HRW suspects Israeli military used white phosphorous in Gaza not as a smokescreen but as an incendiary weapon

Israel’s recent use of white phosphorus bombs in densely populated areas of Gaza violated the rules of war, according to a leading human rights organization. Human Rights Watch said that even before its researchers were able to enter Gaza, they had watched from adjacent perimeter areas in Israel as white phosphorus bombs exploded in the air over densely-packed residential areas in the Gaza Strip.

Human Rights Watch said that Israeli troops began using white phosphorus in Gaza after the ground phase of the military offensive started on January 3rd, a week into Operation Cast Lead, and continued until the cease-fire two weeks later.
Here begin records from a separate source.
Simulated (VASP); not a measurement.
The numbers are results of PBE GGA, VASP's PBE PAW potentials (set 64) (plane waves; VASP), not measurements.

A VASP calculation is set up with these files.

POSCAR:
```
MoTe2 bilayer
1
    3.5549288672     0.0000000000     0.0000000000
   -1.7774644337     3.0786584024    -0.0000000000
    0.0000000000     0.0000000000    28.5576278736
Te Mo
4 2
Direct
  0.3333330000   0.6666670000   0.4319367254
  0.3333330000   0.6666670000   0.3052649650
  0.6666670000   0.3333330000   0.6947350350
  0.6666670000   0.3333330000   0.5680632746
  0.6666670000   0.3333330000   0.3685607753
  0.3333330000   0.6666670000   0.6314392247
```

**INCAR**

The IDF was well aware of the effects of white phosphorus and the extreme danger it poses to civilians, Human Rights Watch said. According to the human rights group, if the IDF actually intended to use white phosphorus for its obscurant effect, it could only have done so lawfully in open areas, and not in downtown Gaza City, or downtown Beit Lahiya.

HRW said that far safer alternatives are available – such as the very effective smoke artillery manufactured in Israel, that does not burn.

Ground-exploded white phosphorous creates a much thicker and more effective smokescreen than shells detonated in the air, the group said, but that was not the tactic Israeli troops employed.

Moreover, in the cases documented by Human Rights Watch, there was no military necessity to create smokescreens because there were no Israeli troops on the ground in those areas at the time.